Performance Evaluations and a Universal Language for Data
Ralph Stout conducted benchmarks at Information Builders of software running TPC-H queries, including two major SQL products. He reported a performance advantage for software using extended set processing (XSP) technology, which recognizes the mathematical identity of data.
Results were similar for a performance evaluation that was conducted by BAE Systems. Tim Ellis of BAE offers feedback about Ralph Stout's benchmarks and his findings about the XSP solution.
Ralph's point is a very good one, and really at the core of the failings of the existing RDBMs. With destructive updating, they must spend inordinate amounts of system resources to try to ensure that no data would be lost in the event of a transaction failure. And to Dave's recent revelation, it's also at the core of why RDBs are so slow: They cannot use the full buffer I/O capacity of current file systems [by using larger, more efficient paging sizes] because to do so would necessitate expensive record bookkeeping and index updating (via more indirect indexes typically) with each transaction.
Each of these actions involves one or more seeks of the files system. Any paging of sufficiently large size (say, multi-megabyte) to gain an I/O transfer rate advantage will result in hundreds or thousands of record update operations (seeks) when the block is save back to disk and therefore brings the whole operation back to a crawl. So they have to try to balance maximizing page size to improve basic I/O transfer performance against the disk seek costs of destructive updates.
In XSP, the sets are, by definition, immutable and therefore there are no destructive updates. This removes the restriction on I/O buffer sizes and allows the data to be moved at full transfer rate capacities. In practice, buffer sizes should only be limited by data set size and therefore automatically optimized by the adaptive data restructuring. The buffers will, by definition, be exactly as big as they need to be for any and all information access operations.
As for points to make to the RDB community 'digiterati', I would offer the following:
Data Integrity - A common point about the value of traditional RDBs is in their ability to ensure data integrity. A couple of specific points about the RDB architecture's approach to continually saving and preserving data as soon as it enters the DB or begins a transaction. As Ralph points out, this is far easier said than done, but RDBs must assure their vast customer base that their data is indeed safe. I think the XSP counterpoint here should focus on the immutability of XSP sets. As long as incoming data has been stored somewhere (anywhere) as an extended set, it is safe until explicitly deleted.

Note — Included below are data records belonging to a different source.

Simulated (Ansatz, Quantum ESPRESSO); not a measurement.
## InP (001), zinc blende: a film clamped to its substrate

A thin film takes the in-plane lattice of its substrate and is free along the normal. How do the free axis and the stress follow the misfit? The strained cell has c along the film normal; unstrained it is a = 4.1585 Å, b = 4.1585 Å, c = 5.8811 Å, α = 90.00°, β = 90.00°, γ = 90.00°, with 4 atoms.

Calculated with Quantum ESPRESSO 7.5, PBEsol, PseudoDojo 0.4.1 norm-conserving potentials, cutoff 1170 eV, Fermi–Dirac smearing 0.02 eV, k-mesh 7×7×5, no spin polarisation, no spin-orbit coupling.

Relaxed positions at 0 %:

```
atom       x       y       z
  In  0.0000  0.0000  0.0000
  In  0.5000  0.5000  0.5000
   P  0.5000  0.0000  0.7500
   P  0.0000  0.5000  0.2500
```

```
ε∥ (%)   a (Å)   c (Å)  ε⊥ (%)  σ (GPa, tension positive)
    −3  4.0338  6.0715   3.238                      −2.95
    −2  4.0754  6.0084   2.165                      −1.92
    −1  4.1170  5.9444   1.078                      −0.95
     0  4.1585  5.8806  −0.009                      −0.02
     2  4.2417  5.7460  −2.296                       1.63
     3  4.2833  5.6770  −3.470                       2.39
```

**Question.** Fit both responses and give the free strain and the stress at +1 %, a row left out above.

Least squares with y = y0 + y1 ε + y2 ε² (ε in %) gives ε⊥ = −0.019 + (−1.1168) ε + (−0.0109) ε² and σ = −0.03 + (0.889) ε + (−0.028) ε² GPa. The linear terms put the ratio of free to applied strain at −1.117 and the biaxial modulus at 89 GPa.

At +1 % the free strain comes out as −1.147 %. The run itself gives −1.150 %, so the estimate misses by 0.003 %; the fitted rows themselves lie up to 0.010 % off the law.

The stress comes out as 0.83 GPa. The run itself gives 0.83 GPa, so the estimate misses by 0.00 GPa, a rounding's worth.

Further, there is no risk during a transaction, no matter how long, that data could be lost due to failure of the transaction itself or the system on which it's running. The only thing that could be lost is the portion of the result or intermediate data set that was "in flight" at the time of the failure. But since the original data is still safe in an immutable set, the operation can be simply re-executed. In addition, this re-execution can still take advantage of all completed sub-operations since their resultant sets and mathematical identity would also have been saved to immutable extended sets, thereby recouping much of the resources consumed by the original transaction operations.
Duplication - The buzzword today among large data centers and warehouses is "de-duplication". How do I minimize any duplication of data within my vast holdings so that
a) I don't run the risk of losing referential integrity or having concurrency issues when one copy of a data set is modified and another is not, and b) minimize the storage hardware, power, and cooling costs.
(A recent stat I heard is that a current rule of thumb for data warehouses is for each 10 Petabytes of storage, the annual electricity alone is ~$1.1M based on current rates.)
There appears to be considerable work going into this de-duplication effort to find, verify, remove, and re-reference links within RDBs. Since XSP inherently uses the most cost effective (based on set operation costs) data available, and since XSP inherently maintains a complete catalog of the mathematical identities of its datasets, the only reason that multiple, exact copies of the same data would exist in an XSP system is if the same data were ingested multiple times (which is a common problem in large data systems with multiple data sources). However, this could be resolved with a simple set difference operation to define a unique output set. There will be duplication of some data, to be sure, in the form of variously repartitioned data structures as a result of past set operations. But this is of value for two reasons:
1) it supports faster access performance by allowing the XSP system to use the least cost data set available, and 2) it provides a level of data security in the event of a disk failure.
A new point here is that, based on more recent work with set based processors, we've seen that these overlapping set partitions do not add significantly to the total storage since, in practice, most operation results are a tiny fraction (several orders of magnitude less) of the total holdings for a large database. For example, if my holdings are PBs, and my retained result sets are typically ~MBs or even GBs in size, I can on average have ~million result sets and still not double the size of my holdings. How much space is taken up by typical RDB index and secondary structures? :-)
Fault Tolerance - To my last point on disk failure, I would point out that while duplication of data in extended sets would decrease the likelihood of data loss in the event of a disk or track failure, it would not guarantee against data loss without some set theoretic help. Given the huge size (PB class and moving to ExaBytes) of today's data systems, multiple failures which result in irrecoverable loss of data will occur, even on dual parity RAID 6 disk systems. I strongly suspect (though admittedly I haven't given it sufficient thought to fully bake the concept) that it would be possible to design a set of extended set operations which would guarantee that adaptively partitioned extended sets could be constructed and preserved in such a way that ALL data would be automatically duplicated at least once and on separate hardware. This should be quite possible and still require far less total storage than today's RDBs which use from 3X to 10X+ storage to hold all the indexes and secondary storage structures to be able to safely store, find, and update their records.
Sam Alexander has recently written about Childs, Kuratowski, extended sets, Algebraix Data and his Romaji Dictionary. About extended sets he commented:
Hence the crucial point of it all: if you're willing to manipulate extended sets, rather than requiring one specific form (raw, relational or hierarchical), then you never have to worry about converting data from one form to another. It's a universal language of data.
Source: "Extended Set Theory, Extended Set Algebra, and Algebraix Data"In XSP, the sets are, by definition, immutable and therefore there are no destructive updates. This removes the restriction on I/O buffer sizes and allows the data to be moved at full transfer rate capacities.